Student Yashika Bageerathi removed from UK as legal bid fails
- Published
An A-Level student from north London has been removed from the country and has flown back to Mauritius after a last ditch legal challenge failed.
Earlier a High Court judge refused to grant an injunction to block the removal of Yashika Bageerathi.
The 19-year-old's lawyers had wanted her to remain in the UK so she could take her case to the Court of Appeal.
Her cause sparked a petition which has 175,000 signatures as well as a protest through London.
The student, who has been in the UK since 2011, left on an Air Mauritius flight which took off from Heathrow Airport at 21:00 BST.
Ms Bageerathi, who was two months away from taking her A-Level exams at Oasis Academy Hadley in Enfield, told the BBC it was unfair to force her to leave.
Speaking from the immigration service van taking her to the airport, the student had said she and her family would be prepared to leave the UK for a "safe place" once she had completed her studies.
She told the BBC's home affairs correspondent Tom Symonds it was unfair she was being forced to leave the UK.
The Home Office said it had received assurances the student would be able to complete her tuition in Mauritius.
'Needlessly cruel'
Keith Vaz, chairman of the Home Affairs Committee, wrote to the Home Secretary asking her to "urgently reconsider" the "needlessly cruel" decision to deport the student.
Ms Bageerathi's school principal Lynne Dawes said the student was "petrified".
Ms Dawes, who said she had spoken to Ms Bageerathi at 14:00 BST, said: "I just cannot believe they would send her back six weeks from her exams."
Speaking to BBC News, she added: "Why can't there just be some compassion and humanity to allow her to stay and do those A-Levels?

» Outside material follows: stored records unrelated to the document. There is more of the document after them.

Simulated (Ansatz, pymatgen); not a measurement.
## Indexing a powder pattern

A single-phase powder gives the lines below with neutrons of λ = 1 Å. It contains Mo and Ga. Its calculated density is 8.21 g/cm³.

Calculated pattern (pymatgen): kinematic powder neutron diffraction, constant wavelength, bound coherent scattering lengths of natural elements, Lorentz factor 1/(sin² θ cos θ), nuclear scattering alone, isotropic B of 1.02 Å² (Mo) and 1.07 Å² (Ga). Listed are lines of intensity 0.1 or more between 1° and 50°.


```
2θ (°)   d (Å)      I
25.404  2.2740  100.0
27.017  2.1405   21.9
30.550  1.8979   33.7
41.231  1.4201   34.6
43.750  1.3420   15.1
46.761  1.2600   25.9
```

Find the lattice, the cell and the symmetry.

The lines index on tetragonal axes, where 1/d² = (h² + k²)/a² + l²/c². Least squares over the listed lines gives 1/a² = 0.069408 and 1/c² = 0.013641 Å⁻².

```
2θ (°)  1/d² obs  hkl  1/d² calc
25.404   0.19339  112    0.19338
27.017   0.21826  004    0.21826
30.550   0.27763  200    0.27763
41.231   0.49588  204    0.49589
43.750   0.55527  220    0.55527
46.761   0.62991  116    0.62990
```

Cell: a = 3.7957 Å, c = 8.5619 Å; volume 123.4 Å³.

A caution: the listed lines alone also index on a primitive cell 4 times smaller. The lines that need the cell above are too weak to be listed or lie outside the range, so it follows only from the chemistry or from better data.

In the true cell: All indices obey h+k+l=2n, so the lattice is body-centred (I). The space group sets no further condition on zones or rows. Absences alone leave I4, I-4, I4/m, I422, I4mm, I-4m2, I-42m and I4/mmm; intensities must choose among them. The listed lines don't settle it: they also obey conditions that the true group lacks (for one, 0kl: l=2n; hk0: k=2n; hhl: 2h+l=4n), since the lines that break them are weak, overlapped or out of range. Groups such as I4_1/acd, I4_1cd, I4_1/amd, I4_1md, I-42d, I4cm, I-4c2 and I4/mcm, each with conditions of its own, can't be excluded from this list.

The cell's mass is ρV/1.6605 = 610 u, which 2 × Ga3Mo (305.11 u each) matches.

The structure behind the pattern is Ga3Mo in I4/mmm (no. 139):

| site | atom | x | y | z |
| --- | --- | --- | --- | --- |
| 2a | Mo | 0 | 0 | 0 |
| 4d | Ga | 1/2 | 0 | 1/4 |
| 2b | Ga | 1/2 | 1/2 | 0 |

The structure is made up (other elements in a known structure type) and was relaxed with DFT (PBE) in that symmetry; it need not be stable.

"I know there are laws but I just cannot get why, in effect, what is a few more months. It wouldn't hurt anyone over here, but it would make such a massive difference to her life."
She said there was "no compassion being shown" and that she was "embarrassed to be British".
Failed asylum bid
Air Mauritius said it had refused to take her last Sunday because all of the administrative and security conditions had not been met. It said as these had now been fulfilled, it had no choice other than to fly her.
It said it regretted "this situation, but as all airline companies cannot but abide by decisions taken by relevant authorities".
On Tuesday, Ms Bageerathi's mother, Sowbhagyawatee, had asked the Home Affairs Committee to release her.
In the letter to the Home Secretary,, external Mr Vaz said that neither a senior immigration official nor Immigration Minister James Brokenshire had offered a "compelling reason" why the student should be deported before being allowed to sit her examinations next month.
"It is a hardship enough for this young woman to be separated from her family and returned to Mauritius where she claims she fears persecution," he wrote.
"To interrupt her education at this late stage in order to do so seems needlessly cruel.
"It is within your gift as Home Secretary to defer Yashika's deportation and I strongly urge you to do so."
A Home Office spokesman said: "We consider every claim for asylum on its individual merits and in this case the applicant was not considered to be in need of protection.
"The case has gone through the proper legal process and our decision has been supported by the courts on five separate occasions."
Ms Bageerathi has been held in Yarl's Wood Immigration Removal Centre in Bedfordshire since 19 March.
Her school friends held a protest in Parliament Square on Saturday.
She had come to the UK with her mother and younger brother and sister from Mauritius in 2011 to escape a relative who was physically abusive.
The family claimed asylum last summer. Her mother and siblings also face removal from the UK.
Owing to Ms Bageerathi's age, her application was considered separately and she was forced to return to Mauritius alone.